Using Oracle TimesTen With Oracle BI Applications (Part 2)

Last time I posted an introductory blog to this series of posts on using Oracle TimesTen with Oracle BI Applications (OBIA). Today, I am going to look at some of the OBIA structures and then start to explore the ways we can use TimesTen with OIBA. As TimesTen may be a new topic for some readers, I will also talk about some of the features of TimesTen and some of the differences from Oracle 11g that we need to allow for in building a solution that incorporates TimesTen.

As I described, OBIA consists of three principal pieces: an ETL system to extract source data, stage, transform it  and, finally, publish it to a data warehouse; a database to host both the staged data and the target data warehouse tables; and OBI to provide dashboards and other analysis. During the data load process the ETL extracts the propriety formatted data of the source systems (EBS, JD Edwards, SAP, whatever) and transforms it into a common model that is usable by the reporting layer. The OBIA product development team have done most of the legwork in mapping the complex ERP, HR and CRM application schemas through to the reporting database, however some work may be needed to deal with source customisations such as the use of flexfields. From our point of view we are only concerned with two areas, the OBIA database's warehouse layer tables and how they are mapped into the OBI physical and logical data models. How data is extracted and staged is not of so important for our TimesTen work

In OBIA we can readily find the tables of interest. The table names all begin with 'W_' for warehouse, have a content related name such as INVOICE and end with a suffix that indicates the usage. There are three suffixes that we need to consider for loading into Oracle TimesTen:

  • _F for the fact tables
  • _D for the dimension tables
  • _A for aggregated fact tables
OBIA Files

Looking at the structure of a fact table we can see that we have columns for the measures and key columns that are used to join to the related dimension tables keys, in other words a Star Schema. On the face of it it sounds like we can take the simple approach and copy the required tables to TimesTen or perhaps amend the ETL process to use TimesTen as the target database. Remember that TimesTen is an in-memory database and every object transferred to the database needs to be loaded into the TimesTen server RAM;  we are thus unlikely to have enough RAM to store all of the OBIA warehouse tables. We must also remember that not all of the RAM on the server can be dedicated to TimesTen table storage. In addition to the RAM needed by the OS we may well need to dedicate memory for other processes running on the same platform - in the case of Exalyitics this could well be both Essbase and OBI. Even then not all of the memory allocated to TimesTen can be used for table storage. There is a significant amount need for working space (similar to the temporary tablespace in Oracle 11g) and space may be need for any other TimesTen database structures such as indexes, materialized view and PL/SQL packages.

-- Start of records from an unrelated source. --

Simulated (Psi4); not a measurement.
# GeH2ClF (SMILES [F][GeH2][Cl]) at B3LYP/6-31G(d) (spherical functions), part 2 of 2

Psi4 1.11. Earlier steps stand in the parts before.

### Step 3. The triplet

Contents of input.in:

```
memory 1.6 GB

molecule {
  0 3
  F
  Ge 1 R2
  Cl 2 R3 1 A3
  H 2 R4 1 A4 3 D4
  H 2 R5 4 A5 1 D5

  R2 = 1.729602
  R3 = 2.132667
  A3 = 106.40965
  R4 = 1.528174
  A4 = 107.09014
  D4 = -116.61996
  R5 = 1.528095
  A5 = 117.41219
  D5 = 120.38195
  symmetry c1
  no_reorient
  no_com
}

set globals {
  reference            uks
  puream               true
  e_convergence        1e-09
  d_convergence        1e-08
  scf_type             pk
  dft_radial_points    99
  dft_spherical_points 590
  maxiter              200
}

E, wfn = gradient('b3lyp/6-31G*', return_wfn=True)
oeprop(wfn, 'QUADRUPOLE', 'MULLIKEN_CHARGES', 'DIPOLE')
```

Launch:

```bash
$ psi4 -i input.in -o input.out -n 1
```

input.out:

Building our TimesTen Database

Having downloaded and installed the Oracle TimesTen software we need to create a TimesTen database server. This process is well described in the quickstart.html document in the The TimesTen install directory. We need to create both a TimesTen server and a TimesTen client. Both of these are configured as ODBC data sources; on Linux we will have to edit odbc.ini files but for Microsoft Windows we can use the Data Sources applet and create our connections in the GUI. Once the database is running we can connect to using ODBC or JDBC and start to create tables. I tend to use SQLDeveloper for this as I am used to the tool, if you like using the command line there is a program called ttisql which looks quite similar to SQL/Plus. We will need to use ttisql anyway to physically instantiate the database for the first time

My TimesTen Server is called DW_PETE_TT. As it is running on a small testing environment I have kept the memory size allocations down to 1.5GB for both data and TEMP. A real implementation will have properly sized allocations. I have also created a user (A_TEST) and given the user the necessary grants to create sessions and tables

As I have already mentioned, Oracle TimesTen is a relational database so the basic CREATE TABLE syntax (less any storage specific features such as assigning tablespaces) will work. So by extracting the DDL from the OBIA W_xxxx_F and W_yyyy_D tables we can create empty tables of the same structure in TimesTen. We can then use the TimesTen ttsize utility to estimate the size of the table based on structure and expected row counts. Working with the REVENUE_F table in my sample source schema I have 1,000,000 rows. In Oracle 11gR2 this table occupies about 140MB of disk storage - the same table is estimated to be around 500MB when created like for like in Oracle TimesTen - that's about 3.5 times larger.

TimesTen sizing

Being this much larger is clearly bad news, we may well struggle to fit our database into available RAM (don't forget we need TEMP space too) ; the initial load of data from disk to the database will take a longer as more bytes need to be read from disk, and our queries will need to trawl through a large amount of memory to find our results. We can however improve things. If we are on Exalytics we can use column compression and even if not, we can modify our table structures to use native TimesTen datatypes to save on space. The first thing to tackle is the datatype issue. We can do this manually by changing our create table statement or we can use a new Oracle TimesTen utility (ttImportFromOracle) that may be obtainable from Oracle's TimesTen product team. This utility will inspect the source table and content and generate SQL scripts to: create the TimesTen table with the appropriate column data types and if using Exalytics columnar compression, to extract the data from source and load the target and finally update optimiser stats.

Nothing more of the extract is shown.